The new deputy secretary general of the Muslim Council of Britain has praised the leaders of terror group Hamas and hosted a cleric who compared Jews to pigs and monkeys.
Visiting the grave of Hamas founder Sheikh Ahmed Yassin in 2015, newly elected MCB official Mohammed Kozbar praised him as “the master of the martyrs of resistance, the mujahid [holy warrior] sheikh, the teacher”.
Mr Kozbar, who is also general secretary of Finsbury Park Mosque in North London, also met senior Hamas leaders Ismail Haniyeh — Gaza’s ex-prime minister — and its hardline former foreign policy chief Mahmoud al-Zahar.
Kozbar visiting the grave of Hamas founder Sheikh Ahmed Yassin
Despite these contacts, an MCB spokesman said suggestions that Mr Kozbar supported violence or antisemitism were “smears”. The London branch of the National Association of Muslim Police has “praised” Mr Kozbar, according to the review of the government’s Prevent strategy, released this week.
Disquiet over Mr Kozbar’s appointment also centres on his decision to host Egyptian cleric Omar Abdelkafi, whom he described as “our beloved preacher”.
Mr Abdelkafi is on record quoting from the Protocols of the Elders of Zion, the notorious antisemitic forgery that claims Jews seek to dominate the world, and his Facebook posts include a prayer to “liberate the al-Aqsa mosque from the filth of the Jews”.
Mr Kozbar was also filmed making a speech at a pro-Palestinian rally in London in 2011 saying he looked forward “to the end of Israel, inshallah”.
But last week Mr Kozbar told the JC he was committed to working with “our Jewish friends” to fight both antisemitism and Islamophobia.
His assurances came despite his public support for the former Bristol University professor David Miller and Shaima Dallali, the former president-elect of the National Union of Students, who was removed from her post last year following an investigation into antisemitism allegations.
Mr Kozabar supported calls to reinstate Mr Miller who was sacked in 2021 after claiming that Jewish students were being used as “political pawns by a violent, racist foreign regime”.
He also signed an open letter protesting against the NUS decision to remove Ms Dallali.
Last week Mr Kozbar said: “I look forward to bringing my experience to help Muslim communities be part and parcel of British society.
“I have demonstrated interfaith action at a local level, and it is much needed at a national level.
“I look forward to particularly building this with our Jewish friends. I have worked with many Jewish colleagues who have looked past the Islamophobic smears levelled at me in the past.”
Lord Carlile KC, the former government reviewer of terrorism legislation, said the appointment of Mr Kozbar was “incredibly insensitive”.
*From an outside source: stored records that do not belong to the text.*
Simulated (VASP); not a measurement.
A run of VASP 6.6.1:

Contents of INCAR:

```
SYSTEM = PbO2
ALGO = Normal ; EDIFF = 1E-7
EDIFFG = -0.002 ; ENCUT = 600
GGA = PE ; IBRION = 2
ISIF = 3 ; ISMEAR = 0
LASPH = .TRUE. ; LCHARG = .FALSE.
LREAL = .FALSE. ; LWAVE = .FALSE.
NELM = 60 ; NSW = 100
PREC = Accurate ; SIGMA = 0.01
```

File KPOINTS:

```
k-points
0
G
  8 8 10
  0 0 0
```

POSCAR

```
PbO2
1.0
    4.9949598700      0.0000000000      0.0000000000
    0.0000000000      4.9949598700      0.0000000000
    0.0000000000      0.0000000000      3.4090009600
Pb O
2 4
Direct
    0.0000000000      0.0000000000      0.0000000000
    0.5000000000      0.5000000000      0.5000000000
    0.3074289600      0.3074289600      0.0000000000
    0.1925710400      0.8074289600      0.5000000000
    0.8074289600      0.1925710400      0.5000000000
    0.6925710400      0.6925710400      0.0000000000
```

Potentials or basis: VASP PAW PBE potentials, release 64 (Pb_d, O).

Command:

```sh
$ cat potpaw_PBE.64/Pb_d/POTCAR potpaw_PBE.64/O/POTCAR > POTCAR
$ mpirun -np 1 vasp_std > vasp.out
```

Steve McCabe MP, the chair of Labour Friends of Israel, also said: “This doesn’t appear to be… designed to build tolerance and encourage friendship across communities and faiths.
“This individual has an appalling history and unless he’s prepared to apologise for the past and promise to turn over a new leaf I can’t see how he can be anything but a liability for the Muslim Council of Britain.”